The UCR2 includes three types of data files: an incident file, which includes information pertaining to the incident (specific location, date, and offence details), a victim file, which includes the characteristics of the victim (including relationship to the accused and demographic information about the victim), and an accused file, which includes details about the accused person (such as demographic information and information relating to charges laid against an accused person). It is important to note that one incident can involve multiple offences, accused, and/or victims.
The confidential UCR2 files include all police-reported data for the years 2007–2011. We examine the 5-year file (2007–2011) to ensure adequate sample size to examine our research questions. In order to analyze the relationships of victims and accused, the analysis is limited to incidents with a single accused and a single victim. Due to the structure of the files and the way data are collected, the only way to be certain that the correct victim is linked to correct accused is to limit analyses to incidents with a single accused and a single victim. In addition, given the focus of our research, we limit our analysis to young people. Individuals may be charged in Canada as youth under the Youth Criminal Justice Act (YCJA), beginning at 12 years old and before the age of 18. In short, our analysis is focused on police-reported incidents involving accused persons 12–17 years old, where there is a single accused and a single victim.
Measures
This research examines the impact that the relationship between a victim and offender has on the likelihood of offenders being charged with a crime, while taking into account detailed characteristics of crimes, such as the type of crime, whether weapons were used during an incident as well as demographic characteristics of the crime’s location and of the offender and the victim. Table 1 presents descriptive statistics for all of the variables in the study. The measures used in this analysis include those collected by the police. While additional measures may be of interest for the analysis of victim–offender relationships in the decision to lay charges (such as race and ethnicity), these characteristics are not measured in the police survey.

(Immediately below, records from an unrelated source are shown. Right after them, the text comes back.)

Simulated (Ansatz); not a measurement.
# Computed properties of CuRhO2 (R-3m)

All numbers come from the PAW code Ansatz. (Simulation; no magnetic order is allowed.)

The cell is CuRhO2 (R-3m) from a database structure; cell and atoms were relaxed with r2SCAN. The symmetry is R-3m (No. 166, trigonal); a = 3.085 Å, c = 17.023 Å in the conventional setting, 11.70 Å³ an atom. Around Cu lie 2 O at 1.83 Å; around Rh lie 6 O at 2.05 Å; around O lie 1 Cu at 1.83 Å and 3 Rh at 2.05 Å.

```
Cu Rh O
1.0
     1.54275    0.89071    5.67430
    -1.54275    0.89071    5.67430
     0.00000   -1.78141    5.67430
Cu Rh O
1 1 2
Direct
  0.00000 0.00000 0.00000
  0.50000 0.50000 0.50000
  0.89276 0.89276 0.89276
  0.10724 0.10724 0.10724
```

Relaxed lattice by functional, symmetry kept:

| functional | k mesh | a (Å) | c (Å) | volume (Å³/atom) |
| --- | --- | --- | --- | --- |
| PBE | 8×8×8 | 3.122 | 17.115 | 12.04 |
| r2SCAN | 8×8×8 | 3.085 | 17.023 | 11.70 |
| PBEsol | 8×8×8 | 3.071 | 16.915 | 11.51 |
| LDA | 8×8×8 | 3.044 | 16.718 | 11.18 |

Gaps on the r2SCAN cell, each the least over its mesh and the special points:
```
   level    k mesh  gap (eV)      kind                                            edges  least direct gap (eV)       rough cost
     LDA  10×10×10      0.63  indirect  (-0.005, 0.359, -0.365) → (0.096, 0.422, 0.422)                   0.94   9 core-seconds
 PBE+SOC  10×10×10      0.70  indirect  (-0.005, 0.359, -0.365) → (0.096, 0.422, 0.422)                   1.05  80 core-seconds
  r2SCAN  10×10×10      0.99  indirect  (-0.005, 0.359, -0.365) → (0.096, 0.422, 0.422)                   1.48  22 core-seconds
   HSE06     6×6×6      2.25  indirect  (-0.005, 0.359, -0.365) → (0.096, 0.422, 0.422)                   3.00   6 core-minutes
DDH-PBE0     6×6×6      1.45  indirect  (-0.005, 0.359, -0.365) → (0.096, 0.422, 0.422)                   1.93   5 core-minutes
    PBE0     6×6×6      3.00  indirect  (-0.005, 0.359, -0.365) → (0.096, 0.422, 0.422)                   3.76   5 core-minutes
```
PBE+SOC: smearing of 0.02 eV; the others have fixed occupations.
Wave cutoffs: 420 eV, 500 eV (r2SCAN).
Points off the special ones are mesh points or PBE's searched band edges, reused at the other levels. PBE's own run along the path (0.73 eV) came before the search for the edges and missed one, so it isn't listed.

Percentage Distribution of All Variables, Full Sample, and Stratified by Social Distance Between Accused and Victim.
Note. CMA = census metropolitan area; IP = Intimate Partner; NFLD = Newfoundland and Labrador; PEI = Prince Edward Island; NS = Nova Scotia; NB = New Brunswick.
The dependent variable for this analysis is whether or not police decide to lay charges against an accused young person. Once an incident is determined to have occurred, police may either lay charges (or recommend that charges be laid, as is the case in some provinces) or choose not to lay charges. When the decision is made not to lay charges, the incident is “cleared otherwise.” An incident cleared otherwise can mean that the police chose alternative means to judicial proceedings as specified in the YCJA. Police may choose to clear an incident by issuing an informal verbal warning, a written caution (often a letter to the youth and/or their parents), referring the young accused to a community program (such as a drug abuse program), or they could refer the youth to a formal diversionary program referred to as “extrajudicial sanctions”—programs specified under the YCJA. For this article, we use the dichotomous measure determining if charges were laid or if they were cleared otherwise.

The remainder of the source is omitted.